Discovering Limits

All systems have limits. If I don’t design for them that doesn’t make them disappear! It just means I’ll be unprepared when they’re reached.

Most of the systems I work on accept HTTP requests, perform operations on databases to satisfy them, and format their responses. Though ‘the cloud’ papers over many of the details, each such call is still performed by a physical machine in a physical datacenter. It has finite memory, compute, storage, and bandwidth. And the company has a finite budget on how many machines we rent!

I’ve found limits in both expected places and unexpected ones.

We didn’t limit threads in our CachedThreadPool.

An HTTP request comes in and it is assigned a thread; there’s plenty! But that thread is starved of CPU time and the call is frustratingly slow.

This can create a death spiral: the caller might time out and try again. The retries increase the overall demand on the system, and further exacerbates the problem.

We used up all the available entropy.

I wasn’t aware that the entropy in /dev/random is limited. When we requested too many random numbers it ran out and SecureRandom.nextInt() started taking many seconds to complete!

We were requesting random numbers due to a surge in inbound HTTPS connections: each needs some random numbers! We fixed it by enabling unlimited entropy with the magical -Djava.security.egd=file:/dev/./urandom JVM flag. The extra dot is necessary; urandom is just as good as random.

An additional fix is to adding Conscrypt or Envoy to terminate TLS.

We outran the garbage collector running inside our SSD.

Solid state drives have their own little CPUs inside to manage their blocks of storage. There is a lot of software running inside every SSD, maintaining the illusion of a simple block store.

Each block is like a little hotel room: it is either occupied and holds application data, or unoccupied and available to be written to. Unfortunately, like a hotel room, SSD blocks need to be cleaned (ie. zeroed) between uses. The cleaner is fast and typically invisible.
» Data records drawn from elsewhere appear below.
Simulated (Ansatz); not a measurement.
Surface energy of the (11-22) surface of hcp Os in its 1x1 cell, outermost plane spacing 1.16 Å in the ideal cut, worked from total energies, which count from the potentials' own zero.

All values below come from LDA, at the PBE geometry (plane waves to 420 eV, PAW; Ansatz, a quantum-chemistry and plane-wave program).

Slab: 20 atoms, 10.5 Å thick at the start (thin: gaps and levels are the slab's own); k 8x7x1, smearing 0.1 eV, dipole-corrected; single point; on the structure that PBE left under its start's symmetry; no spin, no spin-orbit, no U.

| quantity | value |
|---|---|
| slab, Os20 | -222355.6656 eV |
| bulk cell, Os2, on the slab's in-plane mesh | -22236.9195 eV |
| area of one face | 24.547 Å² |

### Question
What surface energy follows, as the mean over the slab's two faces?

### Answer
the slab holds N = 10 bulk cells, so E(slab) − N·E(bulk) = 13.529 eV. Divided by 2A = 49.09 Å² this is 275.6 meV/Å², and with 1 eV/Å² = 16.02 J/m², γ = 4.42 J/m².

Under sustained heavy writes we exhausted the SSD’s inventory of clean blocks and our write throughput dropped dramatically. Writes on a disk that was ‘60% free’ went from 500 MBPS to 50 MBPS. That was not good.

Netflix & Chill

Perhaps my favorite JVM library is Netflix Concurrency Limits. Install it in a thread pool or webserver and it automatically learns the component’s two critical characteristics:

The rate that work is produced.
The rate that the work is consumed. Exceeding the limits above causes the consumer to slow!

If ever the production rate exceeds the consumption rate, the Netflix library will fast-fail calls that should not be attempted. Rather than trying to satisfy all inbound requests and doing a bad job at all of them, it ensures that everything attempted can be completed. It turns a thrashing service into one that won’t buckle under pressure.